Outsmarting Outages: Bloomberg Banks on SRE for Reliability
To boost software and systems reliability, the financial data and media giant is deploying teams of site reliability engineers across its workforce.
Stig Sorensen is a man on a mission. As Bloomberg's executive sponsor of site reliability engineering (SRE), he wants to change the way that the financial and media giant builds its software and systems to keep them reliable, scalable and secure.
It's a complicated task. By necessity, Bloomberg's systems are becoming ever more complex in order to handle its massive data center's needs. Each day, the company processes 100 billion market data messages about a host of complex financial instruments, such as stocks, bonds, commodities and foreign exchanges. And it ingests more than two million news stories from 125,000 curated news sources. By comparison, Twitter handles about 500 million tweets per day, says Sorensen.
As the data deluge grows, it's Sorensen's responsibility to ensure that the complicated software that manages it (as well as its underlying infrastructure) stays reliable while keeping up with demand.

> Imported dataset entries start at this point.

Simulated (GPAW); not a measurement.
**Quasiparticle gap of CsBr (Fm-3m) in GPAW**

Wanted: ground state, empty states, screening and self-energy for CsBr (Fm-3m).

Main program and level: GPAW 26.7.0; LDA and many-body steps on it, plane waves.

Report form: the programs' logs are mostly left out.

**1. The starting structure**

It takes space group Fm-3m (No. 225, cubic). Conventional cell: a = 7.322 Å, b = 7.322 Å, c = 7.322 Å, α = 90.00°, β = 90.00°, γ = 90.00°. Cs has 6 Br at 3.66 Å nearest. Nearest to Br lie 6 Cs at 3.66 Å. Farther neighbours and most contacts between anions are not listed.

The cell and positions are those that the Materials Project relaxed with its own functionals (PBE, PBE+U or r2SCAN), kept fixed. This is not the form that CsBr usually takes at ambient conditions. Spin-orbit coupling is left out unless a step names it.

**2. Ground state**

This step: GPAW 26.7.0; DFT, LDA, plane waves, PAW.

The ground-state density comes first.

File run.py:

Bloomberg tapped Sorensen to guide the company's SRE push in 2016. Before that, he logged 12 years as an engineer focused on creating reliable applications software. His team, the product visibility group, is part of Bloomberg's internal infrastructure team, which provides platforms and services to developers throughout the company.
An SRE should be inherently pessimistic and assume that everything will break all the time. If you come in with that mindset and that's how you try to build systems, then you're doing it the right way.
— Stig Sorensen, Executive Sponsor of Site Reliability Engineering, Bloomberg
Operations as an Engineering Problem
As part of his mission, Sorensen must help Bloomberg's technology teams adopt a SRE approach to software and systems development. That means automating platforms and management systems to ensure reliability.
The problem for Bloomberg is that the company's infrastructure staff has traditionally managed those platforms manually. It's a challenge shared by enterprises with high-octane operations like Google that have adopted SRE.
“Sysadmins historically went machine to machine and configured them by hand," Sorensen recalls. It was a constant effort just to keep the engines running, without any pause in the daily grind to consider how to make the platforms run better.
That approach worked 10 years ago, when Bloomberg operators controlled tens of thousands of physical servers. It even worked when the company added an equal number of virtual servers in the last few years—but no longer.
Today, Bloomberg is replacing virtual servers with containers. While virtual servers are a digital copy of physical servers, mirroring all of their hardware and software, a container is a digital copy of a single application, taking up far fewer resources and supporting functions at a highly granular level. Sorensen expects the company's platforms to add 10 to 100 times as many containers as virtual servers during the coming years.
But during the transition to containers, Bloomberg will use all three kinds of servers in parallel, and tech workers must automate and standardize their management to cope with the demands of all three. The SRE initiative enables this adjustment by encouraging operations staff to step back and treat infrastructure like a long-term engineering problem.
“You now have tools to automate these things in practice. You can scale yourself far better," says Sorensen. “If you have a good script, it won't fail. If you ask a human to do the same thing a thousand times, they will definitely fail."
The SRE approach is team based, with four to five people per team. Roughly 40 SRE teams operate across the company today, providing the cross-platform service used in many Bloomberg applications. Six to nine teams handle the market data pipeline (currently the main focus of Sorensen's group), as well as administrative services, software development, virtual infrastructure creation and management, and enterprise-wide digital search services.
Good Pessimists Are Hard to Find
Spreading SRE culture is an uphill struggle, and it's still a patchy, ad hoc, and ultimately decentralized effort, Sorensen admits.
There exists no official SRE training or certification program, and team members must learn the principles of site reliability engineering on the job. Sorensen says that he hopes to introduce a SRE learning protocol in the future, but he adds that, in practice, a SRE approach is mostly a matter of attitude. “We have basically taken engineers with varied skillsets and backgrounds—application developers, network engineers and hardware engineers—and trained them on the job in the best practices of SRE," he says.
When teams recruit new members, either from within Bloomberg's ranks or externally, Sorensen advises them to look beyond CVs and seek out candidates with an aptitude for problem solving. And while most managers look for positive thinkers, he jokes that he keeps an eye out for just the opposite.
"An SRE should be inherently pessimistic and assume that everythin with break all the time," he says. "If you come in with that mindset and that's hose you try to build systems, then you're doing it the right way."
But finding those creative and strategic pessimists is no easy task today.
“We have 5,500 engineers and we're trying to hire SREs as fast as we can," Sorensen says. Of his 40 SRE teams working throughout the company, roughly 20 are hoping to bring on more engineers as soon as possible.
This growing demand is an early indicator of his mission's success: As SRE-focused automation takes root, Bloomberg's initiative is flowering into a company-wide cultural transformation.